Both parties are well aware of the crunch. As usual these days, they're gridlocked on what to do.
Republicans think the problem can be solved with just two words: stingier and shorter. Their proposals would hit future recipients with the double whammy of lower benefits and a later retirement age (an idea Buffett has also floated).
Democrats have lined up solidly behind a bill that goes in the opposite direction. It increases payouts by two percent and sweetens the formula for cost-of-living adjustments (COLAs). The money to pay for it would come from higher payroll taxes, especially on the biggest earners.
Payroll taxes are currently not collected on wages greater than $132,900. The Democratic bill would tax all earnings over $400,000. The rate itself (levied on both workers and employers) would rise 0.1 percent per year from 2020 to 2043, going from the current 6.2 percent to 7.4 percent. The system's actuaries say these changes would keep the fund solvent into the 2090s.
All well and good, but adding a Wall Street boost could make the reform even better. The tax increase could be smaller. The trust fund's solvency could be extended into the 22ndcentury. Millions of workers without workplace retirement plans could reap some of the same stock market gains as workers who have them.
Alicia H. Munnell lives and breathes retirement policy. It was her calling card for a top job in the Clinton Administration. Since then she's been a professor at Boston College, where she founded and directs its Center for Retirement Research. In 2006 she co-authored the definitive book Social Security and the Stock Market.
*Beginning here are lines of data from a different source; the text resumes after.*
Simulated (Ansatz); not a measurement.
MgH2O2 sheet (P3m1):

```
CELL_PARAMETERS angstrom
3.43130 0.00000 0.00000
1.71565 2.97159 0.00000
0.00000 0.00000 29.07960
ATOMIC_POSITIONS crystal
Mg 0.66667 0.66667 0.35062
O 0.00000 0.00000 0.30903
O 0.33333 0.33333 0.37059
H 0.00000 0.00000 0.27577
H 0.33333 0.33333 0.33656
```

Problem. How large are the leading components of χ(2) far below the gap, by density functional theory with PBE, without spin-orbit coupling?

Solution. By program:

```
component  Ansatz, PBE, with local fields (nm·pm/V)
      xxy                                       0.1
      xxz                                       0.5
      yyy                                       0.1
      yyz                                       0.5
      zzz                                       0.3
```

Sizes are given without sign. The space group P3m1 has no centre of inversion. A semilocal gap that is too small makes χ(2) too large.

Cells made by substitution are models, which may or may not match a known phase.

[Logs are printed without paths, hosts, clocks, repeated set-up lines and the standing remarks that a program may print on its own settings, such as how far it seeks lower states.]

It's a probing, scholarly work. It doesn't minimize the risks, including the political risks of putting the government in charge of investment decisions. It cites hundreds of facts, including these:
"After all, stocks yield 7 percent after inflation and bonds only 3 percent."
"Two types of government pensions in the United States already invest in equities with no apparent ill effects," the Thrift Savings Program for federal employees and state and local pension funds.